2 icon = "measurements", autoinstances = @AutoInstance(parameters = {
3 @AutoInstanceParam(name="pipelineURL",
4 value="resources/annie-measurements.xgapp"),
5 @AutoInstanceParam(name="menu", value="ANNIE")}))
6public class ANNIEMeasurements extends PackagedController {
7
8}
The menu parameter is used to specify the folder structure in which the menu item will be places. This is a list and works in the same fashion as adding tools to the Tools menu (see Section 4.8.1).
12.3.5 Distributing Your New Plugins [#]
Adding Plugins to the Nightly Build [#]
Each new resource added as a plugin should contain its own subfolder under the %GATEHOME%/plugins folder with an associated creole.xml file. A plugin can have one or more resources declared in its creole.xml file and/or using source-level annotations as described in section 4.7.

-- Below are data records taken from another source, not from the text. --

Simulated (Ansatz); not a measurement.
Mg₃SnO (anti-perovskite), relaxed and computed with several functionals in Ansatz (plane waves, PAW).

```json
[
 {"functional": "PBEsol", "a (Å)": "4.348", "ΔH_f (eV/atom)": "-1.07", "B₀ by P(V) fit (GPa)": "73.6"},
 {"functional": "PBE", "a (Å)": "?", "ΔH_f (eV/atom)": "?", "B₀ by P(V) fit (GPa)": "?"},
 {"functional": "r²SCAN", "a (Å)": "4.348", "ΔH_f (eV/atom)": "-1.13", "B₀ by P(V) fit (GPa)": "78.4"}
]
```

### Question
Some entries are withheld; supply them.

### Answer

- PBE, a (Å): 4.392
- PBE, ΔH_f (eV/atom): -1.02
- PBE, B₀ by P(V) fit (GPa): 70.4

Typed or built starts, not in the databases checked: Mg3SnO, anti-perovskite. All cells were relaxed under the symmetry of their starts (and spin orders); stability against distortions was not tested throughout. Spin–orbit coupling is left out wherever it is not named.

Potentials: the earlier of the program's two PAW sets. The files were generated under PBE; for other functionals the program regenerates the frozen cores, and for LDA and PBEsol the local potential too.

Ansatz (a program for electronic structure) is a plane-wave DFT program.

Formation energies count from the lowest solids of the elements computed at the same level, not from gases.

If you add a new plugin and want it to be part of the build process, you should create a build.xml file with targets ‘build’, ‘test’, ‘distro.prepare’, ‘javadoc’ and ‘clean’. The build target should build the JAR file, test should run any unit tests, distro.prepare should clean up any intermediate files (e.g. the classes/ directory) and leave just what’s in Subversion, plus the compiled JAR file and javadocs. The clean target should clean up everything, including the compiled JAR and any generated sources, etc. You should also add your plugin to ‘plugins.to.build’ in the top-level build.xml to include it in the build. This is by design - not all the plugins have build files, and of the ones that do, not all are suitable for inclusion in the nightly build (viz. SUPPLE, Section 18.3).
Note that if you are currently building gate by doing ‘ant jar’, be aware that this does not build the plugins. Running just ‘ant’ or ‘ant all’ will do so.
Hosting A Plugin Repository [#]
If you don’t wish to add your new plugin to the main GATE distribution then the easiest way to distribute it to other GATE users is by hosting a plugin repository.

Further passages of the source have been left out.